My Thoughts on Follow-for-Follow
I’ve never participated in the “get subscribers quick” scheme.

I could have way more followers than I do.
That much is clear to me. I have 62 followers here on Medium, 45 followers on my personal Twitter, and 33 on my recently retired Top Level Sports Twitter account which had nearly 3,000 tweets.
By any measure, those are essentially nonexistent numbers. It’s a big problem in modern society that everyone is obsessed with follower counts and numbers of likes, but even so, it’s frustrating to feel like the time and effort you put into content creation is being wasted on a small following. I’ve likened it to shouting into a void.
What’s especially frustrating is finding other people who have immediate success as creators, or people who have managed to generate large amounts of fans with relatively limited content.
Perhaps my biggest weakness is that I’m poor at marketing myself and making connections. I’m very aware this is an area where I need to improve, but if only there was a way to gain followers quickly…
Oh wait, there is. Maybe you don’t see it as much as in the early days of social media, but follow-for-follow is still a very real thing and a legitimate strategy.
Many people will follow the people who follow them as a way of returning the favor. So, to capitalize on this, someone can simply follow thousands of people and watch as their own number of followers grows.
Sure, not everyone will follow back, but the amount of people you can follow is uncapped, meaning that the more people you follow, the higher your own numbers will eventually get. You can even respond to popular tweets, videos, etc. saying that you will follow-for-follow or sub-for-sub. This allows the people who would play the follow-for-follow game to find you, and, crucially, follow you first.
Obviously, you can gain a substantial amount of followers this way. Even on a platform like Medium, where, in theory, good content should get promoted regardless of where it comes from, I see people all the time who follow thousands of people and are followed by thousands. Unless you are a prolific reader, this doesn’t come without some level of follow farming.
But like I said in the subtitle, I’ve never participated in anything like this, and my follower counts are somewhat of a reflection of that fact. Sure, it’s not impossible to gain followers organically, but it’s much more difficult.
The reasons I’ve opted for that route is due to the shallow nature of the follow-for-follow system. You end up choosing to follow people you don’t know, haven’t engaged with content from, and ultimately, don’t care about.
And if this is true, so is the reverse. The people who follow you don’t engage with your content or care about you, either.
So yes, you can have followers. But what does that really mean if they aren’t people who actually enjoyed something you did and chose to stay updated on your future works?
Every person I follow on any platform is someone who I either know personally or have a real interest in hearing from. It keeps my feeds relevant to me without the clutter of random content.
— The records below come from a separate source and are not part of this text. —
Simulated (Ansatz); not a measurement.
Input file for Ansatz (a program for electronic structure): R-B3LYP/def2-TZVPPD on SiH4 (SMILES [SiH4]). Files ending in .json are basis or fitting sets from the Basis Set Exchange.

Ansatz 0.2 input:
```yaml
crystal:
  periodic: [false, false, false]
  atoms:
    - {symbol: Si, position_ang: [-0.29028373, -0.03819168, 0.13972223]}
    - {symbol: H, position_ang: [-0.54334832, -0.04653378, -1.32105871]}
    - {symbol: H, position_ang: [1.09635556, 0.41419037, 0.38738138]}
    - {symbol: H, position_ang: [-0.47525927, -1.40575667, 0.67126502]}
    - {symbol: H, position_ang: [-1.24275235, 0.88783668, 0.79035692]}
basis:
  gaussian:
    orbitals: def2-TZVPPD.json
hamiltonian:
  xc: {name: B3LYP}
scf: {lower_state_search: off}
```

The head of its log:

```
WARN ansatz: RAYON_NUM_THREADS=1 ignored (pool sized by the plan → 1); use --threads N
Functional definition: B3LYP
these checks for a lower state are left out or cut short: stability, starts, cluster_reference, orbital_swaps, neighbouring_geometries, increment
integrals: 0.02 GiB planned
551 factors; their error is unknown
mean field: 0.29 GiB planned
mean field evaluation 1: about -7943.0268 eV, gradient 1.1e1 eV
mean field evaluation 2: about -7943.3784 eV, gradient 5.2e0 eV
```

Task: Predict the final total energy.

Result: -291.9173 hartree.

It also makes it far more rewarding when someone finds and likes something I’ve written. I’ve earned it, rather than manipulating a system for it.
I can have this mindset while still recognizing that I need to promote myself more, and more effectively. It just means that I don’t feel obligated to follow people back the same way that most people I follow don’t follow me.
I’m not going to knock follow-for-follow — it does a good job of accomplishing a goal — to increase raw follower count. But I don’t think it leads to any increased content engagement, and at the end of the day, I want my content to be the reason people follow me, even if that’s only one at a time.